On photography, constant moments, and memory

Clayton Cubitt starts his fascinating article on how photography is changing with a definition of what French photographer (and the father of modern photojournalism) Henri Cartier-Bresson called “The Decisive Moment”:

Cartier-Bresson believed that the photographer is like a hunter, going forth into the wild, armed with quick reflexes and a finely-honed eye, in search of that one moment that most distills the time before him. In this instant the photographer reacts, snatching truth from the timestream in the snare of his shutter. The Decisive Moment is Gestalt psychology married to reflexive performance art in the blink of a mechanical eye.

It is the creation of art through the curation of time.

Cubitt goes on to point out that we now live in the Constant Moment, where it’s possible to take endless photos of everything, and edit (“curate”) later. Yet, notably, he doesn’t believe that’s a bad thing:

The Constant Moment doesn’t end [what characterizes the Decisive Moment]. All it does is capture the billion missed Decisive Moments that previously slipped through our fingers, by expanding the available window of temporal curation from “here and now” to “anywhere and anytime.” The Constant Moment eliminates dumb luck from photography. It minimizes, as much as anything ever can, the Hawthorne Effect caused by a lifeless camera between our interactions. It continues the photographic tradition of artistic democratization by flattening limits of time, of geography, of access.

It’s very interesting to follow Cubitt’s article by reading Dave Pell’s excellent This is You on Smiles, which essentially argues that the Constant Moment is changing how we experience life and create memories:

During a presentation on happiness at the Ted Conference, Nobel laureate Daniel Kahneman makes a distinction between the experiencing self and the remembering self. Digital photography gives additional dominance to the remembering self. […]

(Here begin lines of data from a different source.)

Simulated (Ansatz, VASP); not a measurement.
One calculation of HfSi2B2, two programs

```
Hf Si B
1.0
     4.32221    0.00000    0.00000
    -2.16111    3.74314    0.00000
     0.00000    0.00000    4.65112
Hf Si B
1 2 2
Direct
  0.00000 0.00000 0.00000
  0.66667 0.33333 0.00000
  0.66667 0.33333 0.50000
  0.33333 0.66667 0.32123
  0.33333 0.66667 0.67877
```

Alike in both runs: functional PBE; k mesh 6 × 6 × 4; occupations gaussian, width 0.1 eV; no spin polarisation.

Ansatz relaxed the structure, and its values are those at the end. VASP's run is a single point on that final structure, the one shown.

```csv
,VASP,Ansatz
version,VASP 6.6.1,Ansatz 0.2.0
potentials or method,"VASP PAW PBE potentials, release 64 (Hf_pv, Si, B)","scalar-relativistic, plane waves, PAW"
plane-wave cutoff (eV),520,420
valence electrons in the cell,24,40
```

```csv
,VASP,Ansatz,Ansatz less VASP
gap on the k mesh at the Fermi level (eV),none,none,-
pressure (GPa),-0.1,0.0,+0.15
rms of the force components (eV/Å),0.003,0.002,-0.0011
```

The digital age gives a new (and almost opposite) meaning to having a photographic memory. The experience of the moment has become the experience of the photo. […]

Snapping and sharing photos from meaningful events is nothing new. But the frequency with which we take pictures and the immediacy with which we view them will clearly have a deep impact on the way we remember. And with cameras being inserted into more devices, our collective shutterspeed will only increase.

Both pieces are worth reading this weekend.